CLEARWATER – The weather made it difficult to judge how successful Clearwater’s first-ever evening market will be, but if local opinion counts, then it should be around for a while.

The market’s first evening was on Jan. 4, and it takes up the entire 500 block of Cleveland Street downtown. It was a soggy, misty, foggy evening right from the beginning at 4 until it closed at 8. At any given moment, the vendors outnumbered customers, but all were hopeful.

Kaliope Mastrostrovasils, a vendor from Danny K’s restaurant in Tarpon Springs was cutting up vegetables for her Greek food offerings. She said she really didn’t know how the market would turn out.

“This is the first week so we’ll have to wait and see,” she said. “The weather is very bad tonight, but I’m going to stay and I’m going to come back. We’ll just have to see what is going to happen.”

The evening market, which will be held on the first Friday of every month, is admittedly a pilot project, according to organizer Pat Fernandez.
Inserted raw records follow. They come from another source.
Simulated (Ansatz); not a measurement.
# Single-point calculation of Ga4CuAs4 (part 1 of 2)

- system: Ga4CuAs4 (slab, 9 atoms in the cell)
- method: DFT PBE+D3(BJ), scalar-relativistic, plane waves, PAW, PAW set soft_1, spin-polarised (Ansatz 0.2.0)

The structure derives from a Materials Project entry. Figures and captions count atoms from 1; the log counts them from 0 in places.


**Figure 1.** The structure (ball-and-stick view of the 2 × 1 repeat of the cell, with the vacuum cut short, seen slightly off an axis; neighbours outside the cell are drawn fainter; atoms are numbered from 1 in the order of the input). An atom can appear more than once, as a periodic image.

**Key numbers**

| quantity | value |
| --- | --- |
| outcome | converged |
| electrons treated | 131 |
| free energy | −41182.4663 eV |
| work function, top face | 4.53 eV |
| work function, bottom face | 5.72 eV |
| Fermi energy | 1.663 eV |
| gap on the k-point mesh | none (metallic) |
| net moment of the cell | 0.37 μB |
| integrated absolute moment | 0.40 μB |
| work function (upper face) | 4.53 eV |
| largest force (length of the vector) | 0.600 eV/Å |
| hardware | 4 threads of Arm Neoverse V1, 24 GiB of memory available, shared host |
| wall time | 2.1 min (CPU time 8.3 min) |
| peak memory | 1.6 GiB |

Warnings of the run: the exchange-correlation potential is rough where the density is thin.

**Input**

“For this year at least, it is a pilot program,” she said. “We didn’t ask for additional funding, there is no music for right now and we have had very little advertising, but we think it is a good idea. Mind you just because I think it is a good idea, doesn’t mean it is.”

Fernandez is the founder of the main Clearwater Market, which is held each Wednesday. She said 18 years ago, then-Mayor Rita Garvey asked her what could be done to attract more people to downtown. She replied that a farmer’s market might do the trick.

“The next thing I knew Mayor Garvey was introducing me as the person in charge of establishing the market,” Fernandez said. “I’ve been involved ever since.”

Fernandez said the idea of the evening market was to get more families involved.

“Our Wednesday market is on during the daytime, and for the last two years or so, people have been asking for a different time,” she said. “They were saying, ‘my husband can’t go because he’s working, my wife can’t go because she’s busy, the kids are in school,’ and so on. By having the market from 4 p.m. to 8 p.m. gives everybody a chance to participate.”

Fernandez hopes to have about 15 vendors participating in the evening market, roughly half the number who show up regularly at the weekly Wednesday market.

“We have some of the same vendors, but we want different ones, we want to create a whole new atmosphere,” she said.

One upbeat vendor was clearly happy with the new atmosphere. Bonnie Boyer of Two Girls and a Beagle makes treats for dogs, cats and birds. She says she has done plenty of research and her treats can actually treat certain animal ailments such as stomach upsets and bad breath. She is delighted with what she saw on the inaugural evening.

“I love this market, I’ll be back,” she said. “This is a beautiful setting and I know more people will come. Having it on Friday evening is good, it gives people something to do and it gives them a chance to shop local and shop small.”

Clearwater resident Charlie Legge was wandering through the market. He said he believes it is a good idea to bring new life to downtown Clearwater.

“This place is a ghost town in the evenings,” Legge said. “I’m sick of having to go to St. Pete for some fun on a Friday evening. I think this is good; anything that brings more business to downtown is good. We also could use some bars to liven things up and some more restaurants; there aren’t many places to eat down here.”

Nearby vendor Bill Staunko was manning his hummus and Middle Eastern specialty booth. He likes the market idea because it brings people together.

“Anytime you have a place for the community to gather it is a good thing,” Staunko said. “I come here on Wednesdays and we’re happy with that, but of course I always think things will get better.” He, like the others, blames the low turnout on the weather.

Organizer Fernandez agreed the weather was an obstacle for opening night but she said it was more than that.

“We just got the go-ahead from the city two days ago so we had very little advertising,” Fernandez said. “But I’m delighted that we did get permission to do this. Our primary purpose is to bring people downtown, encourage them to shop and have dinner down here. It will be interesting to see how many people show up as we move along.”

The market will continue on the first Friday of every month through May. No doubt its future after that depends on how many people show up each week.